Few incidents leading to service incident reports:
- Cooling incident at PIC
- Batch system database server overload at IN2P3
The attendance during the last week was as below.
3.2 Alarms and Availability Data
The GGUS ticket average was as usual, below is the summary for the 4 weeks, with 3 Alarms tickets in total:
- Two alarm tickets submitted by Atlas: Test CERN-PROD on 14th and 15th December
- There was one alarm ticket submitted by LHCb: Test FZK on 15th December
Slide 6 shows how most of the Availability was high (mostly green).
D.Britton commented that the unavailability of RAL for LHCb was due to error in the LHCb SAM tests.
A.Heiss commented that for DE-KIT there was a problem with the tests of the space tokens with dCache.
3.3 Service Incidents Reports
PIC - Cooling Problem
- Failure in cooling system in the morning of 19th December (cause not known)

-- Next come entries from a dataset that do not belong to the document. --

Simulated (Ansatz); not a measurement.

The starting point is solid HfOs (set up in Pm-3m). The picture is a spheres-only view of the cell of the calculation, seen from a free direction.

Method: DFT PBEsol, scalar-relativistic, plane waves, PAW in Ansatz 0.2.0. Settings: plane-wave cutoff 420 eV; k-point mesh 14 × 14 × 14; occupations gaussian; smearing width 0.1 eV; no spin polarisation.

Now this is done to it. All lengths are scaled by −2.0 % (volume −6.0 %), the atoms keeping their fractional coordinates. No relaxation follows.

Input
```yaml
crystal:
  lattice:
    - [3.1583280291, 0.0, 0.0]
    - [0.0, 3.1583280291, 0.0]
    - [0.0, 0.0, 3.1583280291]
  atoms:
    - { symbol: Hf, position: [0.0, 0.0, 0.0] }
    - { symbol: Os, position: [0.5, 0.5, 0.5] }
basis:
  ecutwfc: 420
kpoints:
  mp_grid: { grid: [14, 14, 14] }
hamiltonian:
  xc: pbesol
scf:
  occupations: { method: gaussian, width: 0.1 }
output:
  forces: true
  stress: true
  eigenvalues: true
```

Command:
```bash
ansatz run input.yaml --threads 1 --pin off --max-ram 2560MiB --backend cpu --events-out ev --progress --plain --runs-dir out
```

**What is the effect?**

- Ordered fast shutdown of critical services: 3D, CE, SE
- Cooling problem fixed around 11:00
- Systems fully restarted at 15:00 (LFC replication via Streams excepted)
- Procedures being improved and automated
IN2P3 - Batch System DB Server Overload
- Local batch management system (BQS) failure due to database server overload in the afternoon of 4th January
- Problem due to a user requesting historical information for December (2 millions entries)
- User cancelled his request and resubmitted it with wrong parameters (24 millions entries), cancelled again …
- No job submission nor job status queries were possible
- MySQL restarted
- No other fix as BQS will probably be replaced by another batch system.
3.4 Miscellaneous Information
- LHC produced collisions at 2.36 Tev (world record)
- ATLAS collected 150TB of data with beam on, a significant fraction will be reprocessed
- ALICE decided to blacklist sites not running SL5
- IN2P3 added 60 GB of disk for CMS to store software releases
- BIGID problem for CASTOR at RAL
- FS probe problem at RAL on one of the LHCb disk servers
- Transfer timeouts between PIC and SARA as well as between Weizmann T2 and SARA due to large MTU values used
M.Bouwhuis commented that the issue was due to an OPN problem between CERN and PIC.
- Job submission failures for CREAM-CE at IN2P3
- LAN upgrade and 700 TB added at BNL and was a transparent upgrade without stopping the service.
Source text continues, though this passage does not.